What are the best practices to avoid slow API responses?
There are a few optimizations that you can do to avoid slow API responses:
Increasing the number of records returned per page
By removing the limit parameter, our API, by default, returns 1000 records per request. This helps in reducing the number of requests you need to make to paginate through all the records you need to retrieve. Consequently, with lower page counts, the responses are faster which improves your data retrieval speed overall.

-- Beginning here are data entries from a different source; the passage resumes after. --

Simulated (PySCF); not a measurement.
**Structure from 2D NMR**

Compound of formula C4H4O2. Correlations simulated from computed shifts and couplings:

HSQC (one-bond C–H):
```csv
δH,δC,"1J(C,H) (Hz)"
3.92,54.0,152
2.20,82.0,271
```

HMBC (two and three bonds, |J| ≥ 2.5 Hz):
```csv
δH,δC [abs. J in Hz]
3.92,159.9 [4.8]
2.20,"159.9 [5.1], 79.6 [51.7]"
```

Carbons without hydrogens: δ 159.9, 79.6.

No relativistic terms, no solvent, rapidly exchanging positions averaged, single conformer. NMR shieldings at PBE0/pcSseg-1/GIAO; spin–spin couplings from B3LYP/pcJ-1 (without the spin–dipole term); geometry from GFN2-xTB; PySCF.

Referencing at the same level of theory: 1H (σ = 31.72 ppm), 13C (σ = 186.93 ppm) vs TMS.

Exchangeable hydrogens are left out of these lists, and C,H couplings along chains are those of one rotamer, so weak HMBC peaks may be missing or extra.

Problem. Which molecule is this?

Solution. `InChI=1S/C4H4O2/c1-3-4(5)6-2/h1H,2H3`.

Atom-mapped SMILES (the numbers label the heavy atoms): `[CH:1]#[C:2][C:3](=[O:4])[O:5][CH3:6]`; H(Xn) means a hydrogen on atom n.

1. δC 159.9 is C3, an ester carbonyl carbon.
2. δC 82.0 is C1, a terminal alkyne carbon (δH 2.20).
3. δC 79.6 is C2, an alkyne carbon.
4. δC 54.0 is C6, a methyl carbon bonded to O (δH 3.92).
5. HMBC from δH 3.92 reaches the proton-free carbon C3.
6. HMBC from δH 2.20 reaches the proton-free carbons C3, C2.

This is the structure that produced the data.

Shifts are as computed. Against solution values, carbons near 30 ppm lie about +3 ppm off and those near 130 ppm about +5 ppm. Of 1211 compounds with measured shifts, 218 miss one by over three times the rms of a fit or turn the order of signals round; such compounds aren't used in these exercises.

Reducing the number of records you need to paginate through
Even with a higher number of records returned in a single request, it is possible that the number of records you need to retrieve are still significant requiring you to paginate through a large recordset. When paginating through large page count, typically, anything beyond page=500, the response time becomes significantly slower. To reduce the required pages to paginate through, you can customize the scope of your request for a smaller number of records by adjusting your start_date and end_date parameters. For example, instead of running your requests every hour with 1-hour scope, you can instead conduct your data retrieval every 30 minutes with a 30-minute scope. This in turn will reduce the number of pages you need to paginate through, with each request having a fast request-response cycle.
Utilizing latest.json as a change log service
A better improvement for option "1" above is to actually make API calls to latest.json at even shorter intervals. We usually recommend making them every 5 minutes to immediately get the latest updates and have them persisted immediately on your database. In practice, this usually returns very few records, only needing one or a few requests to get everything within the 5 minute scope. Others have even implemented this on a per 2-minute basis, usually to avoid having to paginate anymore. This helps, so that while there may be a lot more HTTP requests being made, the delivery time for your data is faster.
Even further, you may add logic to when you poll at 5 minutes intervals and when you should poll once an hour. By analyzing the number of records that are being updated on your database per hour, you should be able to identify which hours are busy (a lot of updates coming in), and which hours are not. You can, for example, poll more frequently on busy hours, while during off-hours, poll less.
Paginating in parallel processes
In our API responses, we include a summary object which shows how many records are available based on the scope of the request you made. For example, in the sample response below, the "results" field shows 3159, which means there are as much records that you can retrieve based on the given start_date and end_date. In practice, once you make the initial request, you would already know how many pages would be available knowing there would be 1000 records returned per request. For example below, you need 3 extra requests to get page 2-4, which you can then run in parallel processes as an example below:
1st request: Get the first page and determine the number of records to retrieve
2nd request (parallel): Get with params "page=2" for record 1001-2000
3rd request (parallel): Get with params "page=3" for record 2001-3000
4th request (parallel): Get with params "page=4" for record 3001-3159
We highly recommend considering implementing the options above not just individually, but even in combination with each other. The goal is to ensure you are able to receive updates consistently and immediately, improving your users' experience.